"A Test Posting" was the first post ever published on ebogjonson.com. The text is the opening of Black Ships, a science fiction novel I wrote in a rush after my father died. It's about him, but also friendship, borders, immigration, and a few other things.
That first post was published as is with none of this context. Behind the screen, I envisoned myself working in public towards submitting Black Ships to an agent or publisher. It needed a lot of revision (I cringe at some of the language now and did even then), but it was a complete draft, and the handful of friends I shared it with seemed to like it overall. A few things intervened, though, and my draft went from something that felt promising to a sad. Writing moved from the center of my professional life to its periphery, my grief over my father's death curdled, the real-life friendship that served as a model for the novel's central relationship ended. I gave up writing fiction and put it away. Two decades later, my those reflexive recoil has decelerated a little and reading it is less painful.
I'm not a member of your sect and don't share your particular beliefs and ways, but I'm old enough to have learned the value of courtesy. It's a lesson to which you'd do well to attend. You come to my home unannounced, interrupt my day and demand I tell you what I know of the black ships. You ask me to tell my story, but we both know you're not interested in me, only in what I had the chance to witness. I'm tempted to turn you away, but you'd come back or not leave and I'll not be accused of standing between you and the story your faith holds high above all others. To teach you what true courtesy means, I'll even begin my telling the way you and yours begin any tale that touches upon or concerns your belief: In the name of the Most High, in the Unknowable Names of the Black Ships, in the name of Him Who Rode a Black Ship into the Sky, into the Promised Next, and into the Beyond.
Now. I can tell from looking at you that you're all too young to have seen a black ship for yourself, and that even though they're the basis of your faith they must still feel to you a riddle or a dream. What were the black ships truly like? you ask. What did people think when first they saw a black ship hovering overhead? Time may have cheated you of the chance to see the ships with your own eyes, but understand that even over the decade or so that the ships were here, hovering in Earth's skies, most of humanity was only slightly less ignorant than you, asked the same questions of each other that you ask of me now. It's true the arrival of the black ships ended the old life forever, and that all before’s and after’s are now measured against the day they arrived. But I'm old enough to know that even though they change all of our lives, almost all of us watched their arrival from far away, saw them screens, read about them in words. In the time black ships were among us it was the rare man who ever saw one with his own eyes, and only one or two who could speak of them with any authority. Keep this in mind as you listen to what I have to say.

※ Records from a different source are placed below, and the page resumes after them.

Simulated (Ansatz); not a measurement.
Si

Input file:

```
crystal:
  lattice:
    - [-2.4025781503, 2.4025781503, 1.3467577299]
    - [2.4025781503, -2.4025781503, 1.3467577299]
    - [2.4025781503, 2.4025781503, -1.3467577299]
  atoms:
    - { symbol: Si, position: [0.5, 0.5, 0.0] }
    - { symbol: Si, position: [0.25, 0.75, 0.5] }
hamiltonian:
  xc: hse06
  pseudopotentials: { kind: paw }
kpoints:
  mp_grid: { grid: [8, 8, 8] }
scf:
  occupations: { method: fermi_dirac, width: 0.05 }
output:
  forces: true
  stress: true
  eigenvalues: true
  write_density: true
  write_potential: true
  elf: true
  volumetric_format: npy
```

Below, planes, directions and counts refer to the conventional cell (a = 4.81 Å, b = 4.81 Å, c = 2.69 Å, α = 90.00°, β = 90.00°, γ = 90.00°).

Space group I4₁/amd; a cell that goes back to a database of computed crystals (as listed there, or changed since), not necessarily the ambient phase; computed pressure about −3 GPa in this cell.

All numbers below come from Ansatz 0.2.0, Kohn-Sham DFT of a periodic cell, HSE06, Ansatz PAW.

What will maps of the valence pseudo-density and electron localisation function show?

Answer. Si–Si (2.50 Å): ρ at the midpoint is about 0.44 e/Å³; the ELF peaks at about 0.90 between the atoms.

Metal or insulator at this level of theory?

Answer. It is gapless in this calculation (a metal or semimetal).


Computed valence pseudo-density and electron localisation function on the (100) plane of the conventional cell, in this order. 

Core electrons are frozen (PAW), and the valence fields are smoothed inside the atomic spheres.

At first even those who could see the black ships with their own eyes knew nothing about them, except, of course, that they had arrived, and so there was room in men's minds and mouths for all manner of speculation. It was said the ships came from outer space and from inner space, from this world and from the next. Some men looked to the past and said the black ships had come from a sunken nation only just recovered from ancient cataclysm, that they held old gods returned in glory, or perhaps master builders finally transcendent of time, mortar and sand. Some men looked to the future and said the ships were a message man had sent to himself backward across the arrow of time, while others insisted the black ships were a hoax that had been projected on the world by Hollywood, or been hatched in the secret places of America's spies. Most men, though, looked to the stars and quickly decided the ships were the vessels of extraterrestrial beings, ferry boats for invaders from far flung empires or the flying laboratories of gray scientists with heads the size of watermelons. Men could say these and other strange things because all that was known for sure was something new had been added to the skies above their world, how and why being questions everyone both hoped and feared would be answered in due time. Black and round like globes a half kilometer in circumference, featureless and implacable, hanging aloft without any detectable means of propulsion, unmarked by port-holes and emitting no broadcasts on any known frequency - in the span of a single day at the beginning of a new millennium 100 black ship took station over every metropolitatian on Earth with a population in the millions, and the only thing men could say for sure was that nothing below would ever be the same again.